We are a pretty self-effacing lot as a nation. We do not stand on too much ceremony; we have an innate sense of equality and trying to see everyone gets a “fair go”; and the absolutely worst thing we can say about a person is that they are “up themselves”. Often we are seen as taciturn and perhaps a little dour, far more comfortable doing things, than talking about them. We pride ourselves on our practical, considered approach to issues – and our uncanny ability to develop solutions tailored to our needs, no matter the ridicule or criticism of others.
The people we look up to in all fields of endeavour – from our great-grandparents and grandparents who fought so stoically in two World Wars and other conflicts, through to sport and politics, the arts and sciences, and business and the outdoors today, all fit that mould. We are wary of the flashy extrovert, with the ever-present smile, the cocky, arrogant “don’t pull the wool over my eyes sunshine, I didn’t come down in the last shower” demeanour and the cheap, instant answer to everything. We generally despise them as fake – shallow, inveterate fraudsters and charlatans who, despite all their bravado, can be relied to always fail badly when the crunch comes, and then blame someone else. We far prefer the quiet, level-headed doer, who just gets on with the task at hand, and makes things work.
Sometimes we make the mistake of putting the New Zealanders we admire on pedestals as remarkable, and different to the rest of us. But, in doing so, we fail to recognise that the reason for their success lies often not in their difference, but rather in their quintessential New Zealand approach. John Mulgan came closest to capturing that essence in the seminal New Zealand novel, “Man Alone”, and it is probably no coincidence that the men and women we admire the most have always had more than an element of that in their make-up.
The word that underpins the New Zealand character is reliability – the archetypal safe pair of hands in a crisis. Peter Burling constantly demonstrated that in the recent stunning America’s Cup Series. Taciturn, almost to a fault, yet the symbol of reliability and dependability, and ultimately the winner. Until the explosion of the Barclay crisis the same thing could have been said of Prime Minister Bill English. While the lasting extent to which that may have been damaged by recent events is probably too premature to assess as yet, there is no doubt that the Prime Minister’s historic strengths have been his perceived dependability, and focus on performance ahead of superficiality.
The test of leadership comes with the ability to deal with crisis situations. Just a few weeks ago, Emirates Team New Zealand’s boat pitch-poled dramatically during the start of a challenger semi-final race. It was severely, almost fatally we now know, damaged and could have put paid to New Zealand’s efforts. Similarly, Barclay has become Bill English’s pitch-pole moment. Yet sheer guts, determination and hard work not only saw Team New Zealand back on the water in a day or two, but Burling and crew going on to win the challenger semi-finals and then the final, and ultimately the America’s Cup itself, without ever conceding the merest whiff of their dire predicament to their opponents. In political terms, Bill English now has to do likewise.

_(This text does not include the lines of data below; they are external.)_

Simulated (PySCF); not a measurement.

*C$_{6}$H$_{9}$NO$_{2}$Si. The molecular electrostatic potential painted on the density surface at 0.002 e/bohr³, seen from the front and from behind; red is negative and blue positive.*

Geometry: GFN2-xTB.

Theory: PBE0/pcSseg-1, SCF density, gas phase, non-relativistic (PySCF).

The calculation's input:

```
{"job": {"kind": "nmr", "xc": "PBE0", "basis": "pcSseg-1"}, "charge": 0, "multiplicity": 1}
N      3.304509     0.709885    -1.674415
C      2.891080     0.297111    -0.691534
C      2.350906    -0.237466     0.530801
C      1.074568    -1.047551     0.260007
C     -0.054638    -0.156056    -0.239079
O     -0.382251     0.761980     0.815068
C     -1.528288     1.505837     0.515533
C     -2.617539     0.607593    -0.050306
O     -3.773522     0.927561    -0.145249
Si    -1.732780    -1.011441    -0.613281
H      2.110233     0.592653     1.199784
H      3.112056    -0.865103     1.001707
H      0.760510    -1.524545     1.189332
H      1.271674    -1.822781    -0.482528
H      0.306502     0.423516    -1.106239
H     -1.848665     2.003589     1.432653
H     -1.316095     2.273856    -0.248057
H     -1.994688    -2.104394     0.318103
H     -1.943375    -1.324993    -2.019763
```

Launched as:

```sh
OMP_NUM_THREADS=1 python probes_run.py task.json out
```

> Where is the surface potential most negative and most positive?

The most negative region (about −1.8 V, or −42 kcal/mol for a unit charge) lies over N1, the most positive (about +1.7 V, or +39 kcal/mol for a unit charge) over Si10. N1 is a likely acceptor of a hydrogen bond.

When the schooner America beat the best British yachts in the International Race off the Isle of Wight in 1851 to win what became known as the America’s Cup, Queen Victoria inquired about the fate of other yachts in the race, only to be informed “There is no second.” Those four words have endured in cup history ever since. They are also the words the Prime Minister needs to put front and centre now as he mounts his recovery from the Barclay affair.